It felt important that I put an end to the persona and pull the plug. I feel that a lot of established people in hype-based industries have missed their chance to quit. They're in their 50s and still carrying on a persona that has little to do with their current reality.
That’s real. But I can imagine people wanting to hold onto that, especially if they feel like that’s the only reason that they’re relevant. How do you let that go?
Fuck it. I wanted to jump in the cold water and see who’s actually interested in my journey. Sometimes, just like a snake, we need to shed our skin in order to continue growing. I believe as an artist, it’s my duty to leave my comfort zone to challenge not only my own perspective but also the perspective, conventions and realities of others. As an artist, you are where you are in your career because you've done the work. By deleting a social media account you don’t lose the success nor the work nor the connections you’ve made. After all, Instagram is just a platform.
Did you hold any type of memorial for Maison?
I didn't want to make it a thing and just went dancing after I deleted the account. I had a really fun time dancing by myself, feeling the weight off my shoulders and realizing that I now have space and time for other things. It felt good to let go. The account gave me a lot of independence and stability but it was a burden at the same time.
R.I.P. Maison Hefner.
Where do the statements that you’re known for come from?

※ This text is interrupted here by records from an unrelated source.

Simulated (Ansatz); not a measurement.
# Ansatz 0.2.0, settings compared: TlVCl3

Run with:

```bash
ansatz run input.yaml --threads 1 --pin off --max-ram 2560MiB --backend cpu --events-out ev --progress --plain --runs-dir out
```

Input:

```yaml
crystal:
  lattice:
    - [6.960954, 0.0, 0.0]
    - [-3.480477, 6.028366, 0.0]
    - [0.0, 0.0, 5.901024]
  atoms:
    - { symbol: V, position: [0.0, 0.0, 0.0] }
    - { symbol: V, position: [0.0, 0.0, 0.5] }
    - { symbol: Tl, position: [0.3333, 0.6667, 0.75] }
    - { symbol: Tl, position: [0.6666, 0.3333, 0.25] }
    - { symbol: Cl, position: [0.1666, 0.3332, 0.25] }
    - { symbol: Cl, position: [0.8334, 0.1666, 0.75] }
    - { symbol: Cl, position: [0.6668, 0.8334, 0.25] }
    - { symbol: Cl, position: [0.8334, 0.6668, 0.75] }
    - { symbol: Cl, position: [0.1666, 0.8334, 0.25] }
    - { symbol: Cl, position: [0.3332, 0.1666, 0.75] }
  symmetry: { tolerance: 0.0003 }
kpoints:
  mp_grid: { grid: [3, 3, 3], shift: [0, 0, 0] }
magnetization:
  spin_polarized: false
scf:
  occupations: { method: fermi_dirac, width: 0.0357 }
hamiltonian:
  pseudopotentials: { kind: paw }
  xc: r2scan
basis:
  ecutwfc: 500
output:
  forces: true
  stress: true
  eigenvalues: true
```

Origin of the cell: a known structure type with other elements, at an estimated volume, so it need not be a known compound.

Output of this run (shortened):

My texts are like snapshots, similar to photos. They’re memories or notes from certain moments in my life: observations from things that happened to me, things that I thought of, dreams, etc. I basically just write whenever I have time and I write until my head is empty. I have a lot of input and I need to let all of it spill out. It’s how I process things. I take out the trash.
Love that.
And I keep them all in shoe boxes, like time capsules.
That reminds me of when I go home and get to flip through the box my mom keeps all of my stuff from growing up in. I give her a hard time for it sometimes but I’m actually so glad she’s kept it all for me.
It's 100 percent like that. There's no order whatsoever. I can only roughly guess what time things are from based on the style of my handwriting or the content.
It’s interesting seeing how my handwriting has developed over the last decade. I have multiple different styles of handwriting depending on what I’m writing or how I’m feeling.
How important are these statements to your work?
Text is always the foundation of my work, but not always the visible end product. It is the basis for my ideas but from there my thoughts develop. I think of it the same as writing a script. You might start with black words on white paper but it eventually becomes a vivid moving image.
To be honest, because of Maison Hefner, I mostly know you for your tattoos. What has your art journey looked like though outside of that?
Although I went to an art school I didn’t learn to paint until after. I taught myself. And I started doing small shows with my friends, which is how I met my gallerist, André Schlechtriem. He gave me the opportunity to have my first big gallery show at Dittrich & Schlechtriem. I developed the idea for an installation called “If This Is You Who Am I”. It combined poetry and painting with sound and light and was brought to life in collaboration with Yasmina Dexter and Elias Asisi.
Do you want to talk more about the show you just finished at NAK Neuer Aachener Kunstverein, THANK GOD GOD IS DEAD?
My father died when I was only 18 years old and I felt alone trying to confront my thoughts and questions about it. Writing was a way of processing this grief through a creative channel. It helped me understand myself better as a human — a human that will also die at some point. Sooner or later. I feel like death is a subject people do not necessarily feel comfortable talking about so I wanted to create a space where one can engage with it as part of a collective experience.
The main piece incorporates three coffin-like beds and a sound piece, made again in collaboration with Yasmina Dexter. It repeats a long list of aphorisms: “THANK GOD CAPITALISM IS DEAD,” “THANK GOD SOCIAL MEDIA IS DEAD” and “THANK GOD NOTHING IS DEAD.” The audience is invited to lay in the coffins and I personally found it interesting looking at the people and just wondering what they were going through as they listened.
So are you done doing tattoos… forever?
Maybe not forever. I don’t like the word “forever,” for obvious reasons. But I think for now, I’ve done everything that I wanted to do with tattooing.
Do you have a favorite quote? One that’s not yours.
I have a cap by the artist Jenny Holzer that states, “PROTECT ME FROM WHAT I WANT.” I stole it. It doesn’t always work.